If you’re going to obtain a credit card, then you must know how to use it smartly, otherwise, you could end up getting yourself in debt and causing unnecessary stress.

Smart Ways To Use A Credit Card

In this article, we are going to look at the different types of credit cards and how to use them smartly.

How To Choose The Right Credit Card

Before you can begin smartly using your new credit card, you’re first going to need to obtain one.

Let’s take a look at the most popular credit cards…

Purchase Credit Cards

A purchase credit card allows you to spend money on shopping purchases and pay back 0% interest, as long as you keep up with your monthly payments.

For example, if you got a purchase credit card with a £1000 limit, you could essentially spend the whole £1000, and as long as you pay it back by the due date, you won’t pay any interest.

Purchase Credit Card

Reward Cards

Reward cards have become increasingly popular over recent years, which isn’t surprising considering they allow you to earn ‘points’ that can be exchanged for hotel rooms, shopping, and even flights.

Reward Card

Credit Builder Cards

If you’ve got a bad credit score, there is still the possibility you will be accepted for a credit builder card. Credit builder cards tend to have a higher API as they are normally given to people with poor credit.
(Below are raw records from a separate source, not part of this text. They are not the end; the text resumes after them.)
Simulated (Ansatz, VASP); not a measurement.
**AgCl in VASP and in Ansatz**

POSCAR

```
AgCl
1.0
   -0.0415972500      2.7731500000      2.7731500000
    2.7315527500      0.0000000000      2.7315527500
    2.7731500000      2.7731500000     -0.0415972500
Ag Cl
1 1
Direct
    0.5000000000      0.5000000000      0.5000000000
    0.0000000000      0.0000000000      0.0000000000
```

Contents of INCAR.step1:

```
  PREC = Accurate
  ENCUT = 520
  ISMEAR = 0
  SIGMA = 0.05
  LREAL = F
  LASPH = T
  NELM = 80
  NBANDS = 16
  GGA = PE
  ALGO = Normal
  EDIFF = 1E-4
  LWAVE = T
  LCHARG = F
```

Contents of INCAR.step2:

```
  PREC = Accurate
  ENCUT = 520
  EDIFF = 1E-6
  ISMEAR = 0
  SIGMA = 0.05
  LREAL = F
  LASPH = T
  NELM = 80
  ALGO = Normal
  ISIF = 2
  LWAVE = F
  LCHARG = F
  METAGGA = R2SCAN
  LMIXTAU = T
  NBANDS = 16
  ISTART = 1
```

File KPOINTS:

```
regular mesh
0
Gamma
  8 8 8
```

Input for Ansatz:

If you make sure to pay off the required balance each month, you can begin building your credit score, until you can be accepted for credit cards with a lower rate.

6 Smart Ways To Use A Credit Card

Now you understand which card is best for your needs, it’s time to talk about how to use them efficiently and smartly.

Below are 6 smart ways to can use a credit card to ensure you don’t get yourself into a difficult situation you can’t get out of.

1. Use The Interest-Free Period Wisely

When you spend money on your credit card and pay the balance in full by the due date, you won’t be charged any interest.

If you make sure to pay your balance in full by the end of each month, you’re essentially borrowing free money and paying it back at 0% interest. If however, you don’t pay your balance in full, then you’ll be subject to interest.

Interest-Free Sign

2. Set The Right Credit Card Limit

When you get a new credit card, it’s going to have a certain credit limit. A credit limit is the amount of money you are entitled to borrow.

We recommend sticking with an amount you can pay back in full, otherwise, you could end up getting in too much debt, and not be able to get out of it.

It is also worth mentioning that you can always decrease your credit limit, as long as the amount you want to decrease it by has been paid off in full.

Limit Sign

3. Pay More Than The Minimum

At the end of the month, you’ll have the option to either pay your minimum balance, full balance, or a boosted payment. We advise paying either your full balance or a boosted payment as it will increase your credit score, allowing you to get better credit.

4. Automate Your Payments

Taking into account how busy everybody is nowadays, it can be easy to forget about your monthly payment, especially if your credit card is new.

Luckily, a lot of credit cards allow you to set up a monthly direct debit payment, making sure you’re never behind when it’s time to pay.

If you do miss a payment, you can sometimes be charged a late payment fee, so it’s important to stay on top of things.

5. Make The Most Of Balance Transfers

Some cards come with the added option of a balance transfer. A balance transfer is when you move all your existing debt from one credit card company to another.

The benefit of this is that the new company will allow you to pay 0% interest for an agreed length of time.

This is great for people who are struggling to pay their credit cards off and looking to switch over to a provider with a 0% interest rate.

6. Let Your Credit Card Protect You

Under section 75 of the Consumer Credit Act, it is required that your credit card provider holds responsibility for any purchases between £100 – £30,000.

This means that if a transaction was to go wrong, it’s down to the credit card provider to refund you the money.


Getting a credit card is a great way to borrow money and pay it back over a certain amount of time. If you follow the steps outlined in this article, you shouldn’t have any problems paying back what you owe.